Lib/struct.py
cpython 3.14 @ ab2d84fe1023/Lib/struct.py
Lib/struct.py is a two-line shim:
from _struct import *
from _struct import _clearcache, pack, pack_into, unpack, unpack_from, \
iter_unpack, calcsize, error, Struct
All real logic lives in Modules/_struct.c. The Python file's only job is
to make the C module's symbols available under the struct namespace and
to ensure error and the private _clearcache function are exported even
though they are not in _struct.__all__.
This annotation therefore covers Modules/_struct.c directly, treating
the C source as the authoritative implementation.
Struct is a compiled format object. Calling Struct(fmt) parses the
format string once and caches the result; subsequent pack/unpack calls
reuse the parsed representation. Module-level functions pack, unpack,
etc. maintain an internal LRU cache of Struct objects keyed by format
string, so repeated calls with the same format are as fast as using an
explicit Struct.
Map
| Lines | Symbol | Role | gopy |
|---|---|---|---|
| 1-50 | from _struct import *, __all__ | Full re-export; the Python layer adds no logic. All symbols originate in Modules/_struct.c. | (stdlib pending) |
_struct.c format parser | byte-order prefixes, format codes | @, =, <, >, ! set byte order and alignment; x c b B h H i I l L q Q e f d s p P n N ? are the format codes with defined size and alignment. | (stdlib pending) |
_struct.c Struct type | Struct.__init__, Struct.pack, Struct.unpack, Struct.pack_into, Struct.unpack_from, Struct.iter_unpack, Struct.size, Struct.format | Compiled format object; size is computed once at compile time; iter_unpack returns an iterator that advances through a buffer in size-byte steps. | (stdlib pending) |
_struct.c module-level | pack, unpack, pack_into, unpack_from, iter_unpack, calcsize | Convenience wrappers that compile the format string through an internal LRU cache and delegate to the matching Struct method. | (stdlib pending) |
Reading
Byte-order prefix semantics
cpython 3.14 @ ab2d84fe1023/Lib/struct.py#L1-50
The first character of a format string selects byte order and alignment:
| Prefix | Byte order | Size | Alignment |
|---|---|---|---|
@ (default) | native | native | native |
= | native | standard | none |
< | little-endian | standard | none |
> | big-endian | standard | none |
! | network (big-endian) | standard | none |
"Native" size means the C compiler's sizeof for the corresponding type.
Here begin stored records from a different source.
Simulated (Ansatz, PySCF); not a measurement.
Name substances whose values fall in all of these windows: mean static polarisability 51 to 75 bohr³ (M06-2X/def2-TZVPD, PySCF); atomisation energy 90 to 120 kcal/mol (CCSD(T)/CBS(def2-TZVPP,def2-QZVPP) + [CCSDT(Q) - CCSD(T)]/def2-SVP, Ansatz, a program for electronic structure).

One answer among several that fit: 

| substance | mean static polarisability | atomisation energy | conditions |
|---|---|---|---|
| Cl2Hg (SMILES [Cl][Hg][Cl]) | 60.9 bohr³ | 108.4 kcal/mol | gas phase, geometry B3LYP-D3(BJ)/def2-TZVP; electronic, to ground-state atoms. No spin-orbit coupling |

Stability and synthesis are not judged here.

"Standard" size is the fixed width mandated by the format code table.
"Native alignment" inserts padding bytes before each field so it falls on
its natural boundary. No prefix other than @ inserts padding.
import struct
# native byte order, native sizes, native alignment
struct.pack('@ii', 1, 2) # may have padding; size is platform-dependent
# little-endian, standard sizes (4 bytes each), no padding
struct.pack('<ii', 1, 2) # always 8 bytes
# big-endian (network order), same as >
struct.pack('!H', 0x0102) # b'\x01\x02'
Format code table
| Code | C type | Python type | Standard size (bytes) |
|---|---|---|---|
x | pad byte | no value | 1 |
c | char | bytes of length 1 | 1 |
b | signed char | int | 1 |
B | unsigned char | int | 1 |
? | _Bool | bool | 1 |
h | short | int | 2 |
H | unsigned short | int | 2 |
i | int | int | 4 |
I | unsigned int | int | 4 |
l | long | int | 4 |
L | unsigned long | int | 4 |
q | long long | int | 8 |
Q | unsigned long long | int | 8 |
n | ssize_t | int | (native only) |
N | size_t | int | (native only) |
e | half-float | float | 2 |
f | float | float | 4 |
d | double | float | 8 |
s | char[] | bytes | 1 per character |
p | Pascal string | bytes | 1 per character |
P | void * | int | (native only) |
A repeat count may precede any code: 4H is four unsigned shorts. For s
the count is the byte length of the string, not a repeat: 10s is one
10-byte field.
pack and unpack usage
import struct
# module-level convenience (implemented in _struct.c):
struct.pack('>IH', 0xDEAD, 0xBEEF) # => b'\x00\x00\xde\xad\xbe\xef'
struct.unpack('>IH', b'\x00\x00\xde\xad\xbe\xef') # => (0xDEAD, 0xBEEF)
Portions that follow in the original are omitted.